On first internships and jobs, an account by Aristotle in Politics

Are you spending most of your time photocopying at your paid internship? Well, if you find that your task is menial and you are capable of more, you are correct. However, an important point that Aristotle touches upon in his work ‘Politics‘, is that the time you spend doing something menial should not simply be judged by the output, but the end by which you will reach upon taking up the menial task.

In Chapter 14 of Book VII (from the Richard Kraut translation), “Nature, we have suggested, has provided us with the distinction we need. She has divided a body identical in species into two different age-groups, a younger and an older, one of them meant to be ruled and the other to rule. No one in his youth resents being ruled, or thinks himself better [than his rulers]; especially if he knows that he will redeem his contributions on reaching the proper age… Some of the duties imposed [on the free] differ [from those of slaves] not in the work they involve, but in the object for which they are for which they are to be done. This means that a good deal of the work which is generally accounted menial may none the less be the sort of work which young freemen can honourably do. [Thus,] It is not the inherent nature of actions, but the end or object for which they are done, which makes one action differ from another in the way of honour or dishonour.”

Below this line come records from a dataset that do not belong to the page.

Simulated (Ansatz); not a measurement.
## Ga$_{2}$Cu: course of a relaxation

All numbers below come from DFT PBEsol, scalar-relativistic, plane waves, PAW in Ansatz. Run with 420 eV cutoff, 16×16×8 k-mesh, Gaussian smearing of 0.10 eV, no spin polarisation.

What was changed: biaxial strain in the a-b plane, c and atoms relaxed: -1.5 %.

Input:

While I do not imply that there is (at face value) anything honourable about photocopying or doing menial tasks, when you reach the proper age to redeem your ‘contributions’, you should do so in a correct and respectful manner. If you are at your current job in the hopes of being accepted to an MBA/JD/MPA/MPP program at either Harvard or Wharton, and then moving into private equity to do as many ‘deals’ and ‘LBOs’ as possible in your pursuit of a never-ending one upmanship, then good for you.